On the other hand—President Harry Truman’s wish for a one-handed economist comes to mind when pondering Pacific affairs—the strategic setting at large appears far more favorable to the United States than during the heyday of War Plan Orange. While the U.S. Navy has kept a squadron in the Far East since the presidency of Andrew Jackson, the United States has only been a resident power in Asia since the Spanish-American War ensconced it in the region. Back then its chief strategic assets were the Philippine Islands, Guam, and a series of island stepping-stones stretching back toward Hawaii. These assets were invaluable in that they assured access to Far Eastern soil. Equal partners in U.S. strategy they were not.
Washington presides over a fellowship of formidable allies that stretches from South Korea and Japan to the north to the Philippines and Australia to the south. South Korea, Japan, and Australia play host to U.S. forces, a mutual defense pact binds the Philippines to the United States, and Taiwan is an informal ally. PLA commanders, in other words, must contend with U.S. allies that occupy the offshore “first island chain” enclosing the mainland’s coastline—a geographic asset ideal for troublemaking.
Chinese commanders must also come to grips with frontline allied forces that need not battle their way overseas from Hawaii or North America to make their weight felt in Asian affairs. The U.S. Seventh Fleet and affiliated joint forces call Japan home. Together they and the Japan Self-Defense Forces comprise a potent multinational fighting force. The Republic of Korea Navy and Royal Australian Navy field imposing if compact fleets complete with Aegis destroyers. European navies are even making their return to Asia. This correlation of forces is a far cry from the early twentieth century, when the U.S. Asiatic Fleet—less a battle force than a hodgepodge of misfit ships—anchored the U.S. presence in a Western Pacific dominated by the Imperial Japanese Navy.

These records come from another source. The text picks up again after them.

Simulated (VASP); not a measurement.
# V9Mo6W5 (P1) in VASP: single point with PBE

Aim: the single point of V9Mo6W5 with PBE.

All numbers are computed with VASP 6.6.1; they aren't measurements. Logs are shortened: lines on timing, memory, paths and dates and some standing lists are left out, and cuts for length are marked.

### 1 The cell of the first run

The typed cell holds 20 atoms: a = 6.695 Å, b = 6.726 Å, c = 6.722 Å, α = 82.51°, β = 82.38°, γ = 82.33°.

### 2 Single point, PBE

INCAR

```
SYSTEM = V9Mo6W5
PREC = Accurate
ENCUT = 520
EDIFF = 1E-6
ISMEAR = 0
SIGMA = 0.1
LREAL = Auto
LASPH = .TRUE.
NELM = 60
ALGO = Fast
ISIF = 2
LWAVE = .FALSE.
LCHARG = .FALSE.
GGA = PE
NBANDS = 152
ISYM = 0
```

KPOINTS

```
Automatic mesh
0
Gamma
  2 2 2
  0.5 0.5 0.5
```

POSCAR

Such are the realities before planners. A latter-day War Plan Orange ought to rhyme with the past in certain respects while acknowledging today’s new normal. The contrast between past and present suggests a few precepts for contemporary war planning. One, an uptempo counteroffensive appears crucial. Once China grabs what it wants, there may be no reversing its gains. It’s hard to imagine the United States and its allies mounting a Normandy-scale campaign of their own to evict the PLA from Taiwan. Two, speed kills even though it’s essential. U.S. forces will encounter some of the same problems the Orange planners foresaw for a cross-Pacific rush toward Japan. Puncturing China’s anti-access defenses, girding for a duel with the PLA Navy surface fleet, and supplying adequate logistical support are just three of the challenges before U.S. planners and mariners.
But three, U.S. forces forward-deployed to the Western Pacific can expedite the Pacific Fleet’s access to regional waters and skies, working in concert with fraternal Asian armed forces. Deploying armaments along and around the first island chain would confine the PLA Navy and Air Force to the China seas, muting the impact of Beijing’s anti-access strategy. Dispatching submarines or unmanned vehicles on raids within the first island chain would throw the PLA Navy onto the defensive, distracting attention and resources from the U.S. Pacific Fleet. And on and on. Any effective war plan will put this advance guard to work, helping the Western Pacific Express arrive in time to make the difference in combat.
War planners of old deserve their encomia, but their work is not done yet. They can render yeoman service from beyond the grave, illuminating the challenges, dangers, and opportunities before the U.S. Navy today. Let’s dust off those old archives, explore the world of War Plan Orange—and grind some fresh sausage.